Romney's "Boring" Choice

Politico nabbed an incredibly unsurprising scoop this morning: Mitt Romney will probably select an "incredibly boring white guy" as his running mate. That's the description attributed to one unnamed Republican official, stating the obvious. Much of the VP speculation has centered on the exciting young politicians from the class of 2010. Perhaps Romney would select Suzanna Martinez or Marco Rubio in the hopes of peeling away some of the Hispanic vote. Or South Carolina Governor Nikki Haley in an effort to rebut charges that Republicans are waging a war on women. Who knows, maybe Romney could even tap Senator Rand Paul if he wants to make sure the elder Paul doesn't use his delegates to cause a ruckus at the Tampa convention.

None of those choices would fit Romney's standard modus operandi. He's the cold calculating consultant, disinclined to any flashy decisions, tending toward the safe bet. The VP selection typically has only a minimal impact on boosting the overall ticket's performance, but a poor choice can sink a campaign (think Sarah Palin in '08 or Thomas Eagleton in '72). As long as Romney continues to run roughly even with Obama in the polls it is unfathomable that the Republican nominee would select anyone who has not been vetted at a national level.

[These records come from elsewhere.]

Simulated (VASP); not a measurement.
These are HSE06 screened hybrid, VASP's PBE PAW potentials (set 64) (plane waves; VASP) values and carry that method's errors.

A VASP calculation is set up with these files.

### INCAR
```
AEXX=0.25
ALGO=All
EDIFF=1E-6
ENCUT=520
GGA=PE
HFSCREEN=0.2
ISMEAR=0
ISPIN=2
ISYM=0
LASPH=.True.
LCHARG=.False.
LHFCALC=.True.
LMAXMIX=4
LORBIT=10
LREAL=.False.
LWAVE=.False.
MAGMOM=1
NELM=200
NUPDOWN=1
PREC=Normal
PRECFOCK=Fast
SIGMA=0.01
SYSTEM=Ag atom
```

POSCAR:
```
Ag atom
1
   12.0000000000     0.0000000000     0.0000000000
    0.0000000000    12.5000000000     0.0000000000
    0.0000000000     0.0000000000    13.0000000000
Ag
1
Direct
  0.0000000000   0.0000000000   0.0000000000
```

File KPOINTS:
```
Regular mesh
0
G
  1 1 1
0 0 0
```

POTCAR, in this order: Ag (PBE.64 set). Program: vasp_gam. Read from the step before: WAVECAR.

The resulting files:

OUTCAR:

The anonymous Republican operative in the Politico story lists Rob Portman, Tim Pawlenty, and Mitch Daniels as the favorites with Bob McDonnell as a fourth option. While Portman has become the darling of the chattering class, I've been surprised by the lack of attention devoted to Pawlenty. He is, after all, a former two-term governor who is accustomed to the national spotlight. Sure, he failed to measure up to the rigors of running his own presidential campaign, but that's not necessarily a negative in a VP selection, especially when you don't want to upstage a candidate at the top of the ticket who is rarely described as dynamic. And while Pawlenty has enough governing experience to pass the competency test, he also has the evangelical bona fides to shore up Romney's right flank. It's a boring selection that would garner few gushing headlines, perfect for the philosophy of the Romney campaign.